High & Low
Who is up? What is below? Where is the front?
High-tech materials and DIY homes, the Western Canon and Trash TV, luxury goods and basic needs – the distinction of high and low is one of the basic mechanisms of creating order. Not only spatially. And that's where things get complicated: Who decides what is high and what is low, and according to which criteria? In terms of culture, the idea of a hierarchical difference in value between high and low seems to be a dated concept at least since the advent of the artistic avant-gardes, and killed for good by mass-media-fueled pop culture. The time of great, sharp cultural divides is over, and values are always reversible. Nevertheless, the distinction between high and low persists, even if subconsciously, and their interplay opens up new perspectives beyond art and culture, be it in the field of high-tech and low-tech or in debates about democratization and participation in politics, urban planning and design.

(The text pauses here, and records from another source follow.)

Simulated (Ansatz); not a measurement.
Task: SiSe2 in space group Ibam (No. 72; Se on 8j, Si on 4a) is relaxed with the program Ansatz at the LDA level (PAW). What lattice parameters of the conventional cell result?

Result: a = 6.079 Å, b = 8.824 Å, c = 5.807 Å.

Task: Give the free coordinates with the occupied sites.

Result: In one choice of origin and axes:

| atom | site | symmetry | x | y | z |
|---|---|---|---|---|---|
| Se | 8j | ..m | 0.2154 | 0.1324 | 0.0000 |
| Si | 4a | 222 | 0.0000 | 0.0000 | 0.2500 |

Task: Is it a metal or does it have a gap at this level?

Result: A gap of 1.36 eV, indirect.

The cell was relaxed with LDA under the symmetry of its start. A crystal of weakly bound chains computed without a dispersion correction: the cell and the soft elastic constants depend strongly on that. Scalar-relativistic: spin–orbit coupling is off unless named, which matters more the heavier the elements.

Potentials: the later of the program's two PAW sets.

Our aim is not to reactivate a normative distinction between high and low, nor to just celebrate its abolition. Rather, the idea is to make these two terms productive again for current developments in technology, design and culture. How does this separation of top and bottom engage with other binaries used in describing the social and political situation we are in? What is its relation to notions of rich and poor, Western universalism and local particularities, challenges of complexity and the longing for simplicity, elitism and populism?
From the outset, the Bauhaus aimed to transcend the opposition between high, pure art and supposedly low applied craft in the name of a new building of the future that would unite every discipline, architecture and sculpture and painting. At the same time, it combined the plea for a synthesis of art and technology and the move towards industrial mass production with the ambition to design architecture and objects for everyone. What has become of this aim? In 2018, its fifth year, the Digital Bauhaus Summit takes up the old distinction between high and low. Is it really as dead as often claimed? Or do we, on the contrary, experience its return in changed constellations? Which emerging dynamics and hybridizations between high and low can be observed? What would a "new unity of art and technology" look like in today's post-digital society? Should design nowadays increasingly focus on the Bauhaus slogan of “Volksbedarf statt Luxusbedarf”, the "needs of the people instead of luxury needs"? And what role do digital technologies play in this?
High and low are intended to be brought into play here as heuristic search terms – not to follow a given direction, but to cut interesting paths of inquiry through a wide variety of topics. Who is up? What is below? And above all, where is the front?
Friday, June 8
Neufert-Mansion, Weimar-Gelmeroda
Track 1
Auf und nieder, immer wieder: Lifecycles of a Cultural Distinction
Hosted by Philipp Albers, Cornelius Reiber
As a basic cultural operation, the distinction between high and low provides value judgments, which are, however, never stable, but continuously revaluated and thus themselves subject to dynamic ups and downs. The track examines these cycles as well as the complex entanglements of high and low in the cultural field, especially regarding their instrumentalization by politics, the contradictory relationship of aesthetic and material value in design and the vicissitudes of high and low in popular Schlager music.
Speakers
Annekathrin Kohout (Author and Blogger, Research Assistant, Universität Siegen)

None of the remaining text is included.